By Joseph J. Bailey (@josephjbailey), University of Nottingham, UK.
“It is not hyperbole to state that we are witnessing a revolution in the human sciences … fuelled by a stunning advancement in capabilities to capture, store and process data, as well as communicate information and knowledge derived from these data” (Miller and Shaw, 2015; p. 180)
We have all been there, haven’t we? Powerlessly sitting in a vehicle amidst of a sea of pollutants. I am of course referring to the traffic jam. They are often the result of rapid urban expansion around city centres that were simply not designed with such volumes of traffic in mind. It is something that people the world over can relate to. Indeed, Statista (with TomTom data) recently released a graphic that identifies the world’s worst cities for gridlock (also see: IB Times, Forbes). Drivers on a thirty minute commute (with no traffic) in Istanbul, Mexico City, Moscow, Saint Petersburg, Bucharest, and Recife (Brazil) could expect to spend more than 100 hours a year in gridlock; that’s over 4 days a year just sitting in a car stationary in traffic! The sheer volume of waste that traffic causes (fuel, money, time) has hugely negative effects on the environment, economy, and human wellbeing. Environmentally, of course, pollutants are also a significant problem, posing risks to both the natural world and human health.
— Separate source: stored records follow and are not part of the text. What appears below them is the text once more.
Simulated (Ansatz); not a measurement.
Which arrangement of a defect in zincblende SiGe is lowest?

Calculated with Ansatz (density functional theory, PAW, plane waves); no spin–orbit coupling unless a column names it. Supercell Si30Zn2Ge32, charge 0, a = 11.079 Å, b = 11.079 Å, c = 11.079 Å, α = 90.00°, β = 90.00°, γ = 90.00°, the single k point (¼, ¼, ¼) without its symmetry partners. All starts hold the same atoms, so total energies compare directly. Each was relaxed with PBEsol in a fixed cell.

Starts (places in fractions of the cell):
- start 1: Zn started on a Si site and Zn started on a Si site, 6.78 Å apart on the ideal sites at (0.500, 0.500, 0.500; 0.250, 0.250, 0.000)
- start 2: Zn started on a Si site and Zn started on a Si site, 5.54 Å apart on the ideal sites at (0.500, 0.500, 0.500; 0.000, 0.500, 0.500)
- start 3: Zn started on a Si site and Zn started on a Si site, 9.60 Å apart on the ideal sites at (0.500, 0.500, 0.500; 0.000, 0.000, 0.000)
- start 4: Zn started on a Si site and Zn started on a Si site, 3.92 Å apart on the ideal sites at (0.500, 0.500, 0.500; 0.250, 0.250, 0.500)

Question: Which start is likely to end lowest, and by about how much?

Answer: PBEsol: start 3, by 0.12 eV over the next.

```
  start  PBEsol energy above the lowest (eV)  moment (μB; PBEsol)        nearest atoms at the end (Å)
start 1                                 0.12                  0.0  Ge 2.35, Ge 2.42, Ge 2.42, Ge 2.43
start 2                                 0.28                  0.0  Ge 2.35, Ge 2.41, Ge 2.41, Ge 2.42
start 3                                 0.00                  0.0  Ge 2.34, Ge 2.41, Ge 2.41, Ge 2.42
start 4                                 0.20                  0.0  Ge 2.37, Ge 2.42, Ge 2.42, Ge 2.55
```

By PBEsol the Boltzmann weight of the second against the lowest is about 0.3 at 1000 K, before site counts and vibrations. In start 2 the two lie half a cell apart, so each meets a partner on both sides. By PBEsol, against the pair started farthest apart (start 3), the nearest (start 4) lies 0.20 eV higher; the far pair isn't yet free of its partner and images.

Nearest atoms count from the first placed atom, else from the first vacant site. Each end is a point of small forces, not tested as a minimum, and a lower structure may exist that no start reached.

‘GIS’, or ‘Geographic Information Systems’, is now ubiquitous in geographical research and beyond. It refers to an array of processing and analysis techniques that use spatial data and theory (see the QGIS introduction to GIS online). GIS can be used across an enormous range of research from natural disaster management and monitoring deforestation, to biodiversity science and geomorphology. This post considers GIS in transport planning.Miller and Shaw (2015), writing in Geography Compass, recently discussed GIS-T (GIS for Transportation), providing an update update on their previous work from 2001. The quote at the top of this post says a great deal in itself and, while people referring to data volumes and computing power is so common it is bordering on a cliché, it really is true and we need intelligent systems to make both sense and use of it. The heart of GIS-T projects is identified as a georeferenced transportation database, probably using a spatial network in which locations, nodes (e.g. junctions), distances, and directions can all be represented in a model. With this spatial network in place, mobile objects (e.g. people, vehicles, freight) can then be incorporated and modelled. Terrain (e.g. if somewhere is very steep) and human-imposed features (e.g. congestion zones, toll roads) can also be considered where they may affect traffic flow and peoples’ decisions.
We are now comfortably into the 21st century, and new technologies can help provide information for GIS-T models. Most notably, GPS technology is widely available in most vehicles and on most individual people (via a phone or tablet). Such mobile tech means that “it is now feasible to collect large amounts of data from a wide range of mobile sensors in real-time or near-real-time at high spatial and temporal granularity” (Miller and Shaw, 2015; p. 185). A better understanding of how people move should help with urban planning, in terms of both policy making and infrastructure design, by allowing scenarios of certain decisions (e.g. creation of a congestion zone where people have to pay to drive into the city centre) to be incorporated into the GIS-T models.
GIS is a fantastic geographical analysis and problem-solving tool that needs to be fully harnessed and applied to a range of problems (from traffic management to conservation planning) if we are to cope in our increasingly busy and complicated world. As we have seen here, GIS-T has enormous potential in urban planning, utilising quantities of fine-scale data that we have never had at our disposal before. Hopefully this will be able to make for more efficient and sustainable cities, towards improved environments, economies, and human wellbeing.
Miller, H. J. and Shaw, S. (2015). Geographic Information Systems for Transportation in the 21st Century. Geography Compass, 9 (4), 180 – 189.